Australia's flagship airline company, Qantas, has had two engine failures within just a couple of days. One Airbus A380 and one Boeing 747, both heading from Singapore to Sydney. With the A380's incident Qantas has cast doubt over the design of the engines.
It has been brought up, however, that there is a possibility of damage to the engines caused by volcanic ash. As you may have noticed, there's a catastrophic volcanic eruption going on in Indonesia where Mt. Merapi is erupting more forcefully than in a long, long time. Of course, the Indonesian officials have been a little bit too eager and quick to deny that the volcano had anything to do with the failures saying that the locations of the incidents are too far away from the volcano.
Well... Two incidents, in a very short period of time, in the same area, in the same flight route... The probability is just rising a bit too rapidly. And, please, just do this small exercise: draw a line from Sydney to Singapore on a map, or vice versa, and tag the location of Mt. Merapi on the same map. What do you see?
According to the latest measurements the (visible) main ash column and plume reach out as far as 350 km west from Mt. Merapi. Not terribly far, that is. But, what I think is more important, the column reaches upwards all the way as high as 16 kilometres, which is far beyond any cruising altitude of any passenger jets. And one thing that has been happily ignored is the fact that in different altitudes the winds blow in different directions. Thus, in the higher altitudes the ash may very well have been carried by the winds to the route of the Qantas jets.
And, as we learned from the Eyjafjöll eruption in Iceland, the winds are perfectly capable of carrying the ash very, very far away and in surprising directions.
This, of course, is speculation, but very plausible speculation. I'd like to see any atmospheric mappings of the ash distribution by altitude levels, similar to those provided in connection of the Eyjafjöll eruption last spring.
I just wonder why the Indonesian airspace hasn't been closed down. Haven't they really learned anything from the past?
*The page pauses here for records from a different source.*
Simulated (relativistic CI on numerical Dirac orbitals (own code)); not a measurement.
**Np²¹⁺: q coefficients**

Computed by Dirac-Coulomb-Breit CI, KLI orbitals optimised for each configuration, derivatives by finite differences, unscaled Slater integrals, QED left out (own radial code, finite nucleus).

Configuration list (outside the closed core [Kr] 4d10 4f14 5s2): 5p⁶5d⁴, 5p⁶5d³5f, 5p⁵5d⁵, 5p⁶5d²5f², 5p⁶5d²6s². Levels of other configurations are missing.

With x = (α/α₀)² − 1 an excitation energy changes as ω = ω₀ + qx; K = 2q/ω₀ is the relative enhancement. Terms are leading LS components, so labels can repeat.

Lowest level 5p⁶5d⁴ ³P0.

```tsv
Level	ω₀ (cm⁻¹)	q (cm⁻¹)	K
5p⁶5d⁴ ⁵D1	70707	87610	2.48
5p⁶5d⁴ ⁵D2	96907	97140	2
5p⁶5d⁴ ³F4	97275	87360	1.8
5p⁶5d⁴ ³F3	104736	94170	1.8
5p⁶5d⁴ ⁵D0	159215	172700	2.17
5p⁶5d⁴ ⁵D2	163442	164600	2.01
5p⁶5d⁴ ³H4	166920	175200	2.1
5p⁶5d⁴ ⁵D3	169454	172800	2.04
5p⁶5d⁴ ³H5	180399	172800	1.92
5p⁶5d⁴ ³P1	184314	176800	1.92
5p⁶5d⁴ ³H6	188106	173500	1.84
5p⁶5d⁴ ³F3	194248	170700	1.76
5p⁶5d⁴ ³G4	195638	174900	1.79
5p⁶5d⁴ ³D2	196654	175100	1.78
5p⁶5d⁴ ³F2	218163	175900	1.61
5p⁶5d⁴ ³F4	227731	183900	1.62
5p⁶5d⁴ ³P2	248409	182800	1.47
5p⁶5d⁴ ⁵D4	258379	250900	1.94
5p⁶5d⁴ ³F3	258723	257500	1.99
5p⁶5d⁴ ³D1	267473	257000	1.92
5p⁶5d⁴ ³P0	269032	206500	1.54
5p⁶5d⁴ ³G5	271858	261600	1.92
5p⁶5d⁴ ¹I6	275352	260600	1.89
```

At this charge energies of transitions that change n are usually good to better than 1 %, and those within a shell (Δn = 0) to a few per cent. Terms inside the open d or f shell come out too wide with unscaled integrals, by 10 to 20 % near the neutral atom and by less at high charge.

Just two very good examples. The British Airways flight BA 009 from Kuala Lumpur to Perth in 1982 during the eruption of the Indonesian volcano Galunggung. The Boeing 747 suffered a total engine failure, all four engines, after flying into the (nearly invisible) ash cloud. And the KLM flight 867 in 1989, where a 747 flew into the ash cloud of the Mt. Redoubt volcano in Alaska and suffered a total four-engine failure.
Not to mention the planes that suffered damage to their engines during the early stages of the Icelandic eruption of this year, before they closed most of the European air space.
In my opinion, it's incredibly irresponsible to just wave off the possibility that these near-misses could have been caused by the volcanic ash of Mt. Merapi, spread all over to the atmosphere in the region of the Qantas' Singapore-Sydney route.